Does Past Success Change Future Returns?

One of the top money managers and deep thinkers of our time, Howard Marks says the ultimate market truths are:

  1. Public psychology determines price action in short-term perspective.

Psychological and technical factors can swamp fundamentals. In the long run, value creation and destruction are driven by fundamentals such as economic trends, companies’ earnings, demand for products and the skillfulness of managements. But in the short run, markets are highly responsive to investor psychology and the technical factors that influence the supply and demand for assets. In fact, I think confidence matters more than anything else in the short run. Anything can happen in this regard, with results that are both unpredictable and irrational.

2. Most things will turn out to be cyclical and eventually mean-revert.

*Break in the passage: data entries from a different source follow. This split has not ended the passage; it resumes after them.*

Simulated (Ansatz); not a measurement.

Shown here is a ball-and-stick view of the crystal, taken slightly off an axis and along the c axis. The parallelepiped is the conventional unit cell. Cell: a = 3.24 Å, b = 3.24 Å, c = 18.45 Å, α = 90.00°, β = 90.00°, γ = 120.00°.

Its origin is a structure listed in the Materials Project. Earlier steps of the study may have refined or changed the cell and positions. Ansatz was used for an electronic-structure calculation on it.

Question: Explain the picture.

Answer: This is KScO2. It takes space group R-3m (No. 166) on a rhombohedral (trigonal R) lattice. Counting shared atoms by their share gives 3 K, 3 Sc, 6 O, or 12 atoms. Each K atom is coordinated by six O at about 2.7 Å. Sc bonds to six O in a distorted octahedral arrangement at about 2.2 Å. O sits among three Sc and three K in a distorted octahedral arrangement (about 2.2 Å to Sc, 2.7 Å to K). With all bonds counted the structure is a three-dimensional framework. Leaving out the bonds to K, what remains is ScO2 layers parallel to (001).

In investing, as in life, there are very few sure things. Values can evaporate, estimates can be wrong, circumstances can change and “sure things” can fail. However, there are two concepts we can hold to with confidence: • Rule number one: most things will prove to be cyclical. • Rule number two: some of the greatest opportunities for gain and loss come when other people forget rule number one.

Marks also believes that past performance impacts future performance in a big way:

If everyone likes it, it’s probably because it has been doing well. Most people seem to think outstanding performance to date presages outstanding future performance. Actually, it’s more likely that outstanding performance to date has borrowed from the future and thus presages subpar performance from here on out.

In the quote above, Howard Marks talks about assets. Does the same principle applies to trading and investing systems? In business, when a company has very high-profit margins, it attracts competition, which eventually significantly reduces those margins.

What happens if too many people start to apply the same market strategy? Usually, that same strategy stops to work for awhile. Faced with poor returns, many will move on and try something new. Then, all of a sudden that same strategy miraculously starts to work well again. This is a basic market principle – anything that works well for the long-term, has to go through short-term periods of not working (losing money).

If everyone becomes a value investor, deep value opportunities will become more scarce. They will likely come once every five or ten years near the bottom of big bear markets. Traditional, long only value investing is hard during prolonged bull markets when a lot of money chases very few good opportunities. Warren Buffett realized relatively early in his career that value investing is not scalable. Then, he switched to buying great businesses at reasonable prices. A true value investor is basically forced to look for short opportunities during much of his career while he is waiting for the next bear market to create incredible long opportunities.

What happens if everyone becomes a momentum investor? Does momentum investing stops working or price trends last even longer and deliver even higher returns? Or maybe, trends become shorter in duration, but a lot more intense and as a result, we see moves that used to take a year to happen in one or two months?

When happens if most people become passive indexers? Correlations are likely to rise further, which means that great businesses will become very attractive deals during market corrections and crappy companies will overshoot to the upside during bull markets and eventually turn into great short opportunities.

In the financial world, you have two basic choices:

  1. Stick to one market approach and go through periods of big drawdowns.
  2. Have several approaches and apply the one that best fits the current market.

I am not saying that one of those approaches is right and the other is wrong. One requires less time and efforts. Thr other significantly reduces drawdowns and potentially can deliver higher returns. One is a science and the other is an art. Art is usually a lot harder.

My strategy is to be flexible and adapt to the ever-changing markets.